I have a wiki with a high volume of edits that need to be made (via API), about 2-3 per second. The wiki can't keep up with them; there ends up being a backlog of edits that need to be made as, e.g., attempts are being made by 10 different bots to make 10 edits simultaneously (all to different pages) and it takes a long time for them to save so that the bots can move on to their next edits.
What's the best way to boost performance in the ways needed to reduce the time needed to save edits, or to be able to save more edits per second by concurrently running bots? Thanks, -- Starstruck
What's the best way to boost performance ...
Depends on a myriad of factors, such as the OS, web server and database and hardware etc.
The simplest answer is to increase your hardware resources, meaning if the site has one CPU, give it two. For anything more specific, we would need more details about the server software and hardware.
Hershel On Wed, Nov 28, 2018 at 2:41 PM Star Struck starstruck7200@gmail.com wrote:
I have a wiki with a high volume of edits that need to be made (via API), about 2-3 per second. The wiki can't keep up with them; there ends up being a backlog of edits that need to be made as, e.g., attempts are being made by 10 different bots to make 10 edits simultaneously (all to different pages) and it takes a long time for them to save so that the bots can move on to their next edits.
What's the best way to boost performance in the ways needed to reduce the time needed to save edits, or to be able to save more edits per second by concurrently running bots? Thanks, -- Starstruck _______________________________________________ MediaWiki-l mailing list To unsubscribe, go to: https://lists.wikimedia.org/mailman/listinfo/mediawiki-l
The server is just the localhost that I use for testing; it's Apache and MySQL running on Ubuntu 18.04 on an HP Elite 3.0ghz with 4GB of RAM https://www.amazon.com/HP-Elite-Professional-Certified-Refurbished/dp/B0094JF1HA. I haven't really figured out what kind of hardware or software I want to use for production, because I haven't done a lot of server administration (I've typically just used a VPS when I needed webhosting, but perhaps my needs now have expanded beyond that, because this is going to be a huge wiki, the same scale as Wikipedia; although my main concern at the moment is with making page saves, rather than page loads, more efficient, since I don't necessarily anticipate having a lot of visitors from the Internet reading the wiki, or else I'd be focusing more on stuff like caching; I mostly just want to set up a workable proof-of-concept for the moment.)

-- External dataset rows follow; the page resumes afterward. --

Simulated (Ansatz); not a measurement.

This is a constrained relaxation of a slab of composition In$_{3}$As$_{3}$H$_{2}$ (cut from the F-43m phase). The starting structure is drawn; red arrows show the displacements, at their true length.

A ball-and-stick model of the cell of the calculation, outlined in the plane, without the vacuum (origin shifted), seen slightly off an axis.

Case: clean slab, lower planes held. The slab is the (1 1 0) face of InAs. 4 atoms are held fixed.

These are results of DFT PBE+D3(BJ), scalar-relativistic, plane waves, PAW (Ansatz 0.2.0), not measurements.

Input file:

I've heard that Wikimedia splits their enwiki database up among more than one server; is that how they're able to handle several page saves per second on the master?
On Wed, Nov 28, 2018 at 8:19 AM Hershel Robinson hershelsr@gmail.com wrote:
What's the best way to boost performance ...
Depends on a myriad of factors, such as the OS, web server and database and hardware etc.
The simplest answer is to increase your hardware resources, meaning if the site has one CPU, give it two. For anything more specific, we would need more details about the server software and hardware.
Hershel
I've heard that Wikimedia splits their enwiki database up among more than one server; is that how they're able to handle several page saves per second on the master?
That is correct. See here https://meta.wikimedia.org/wiki/Wikimedia_servers for more details.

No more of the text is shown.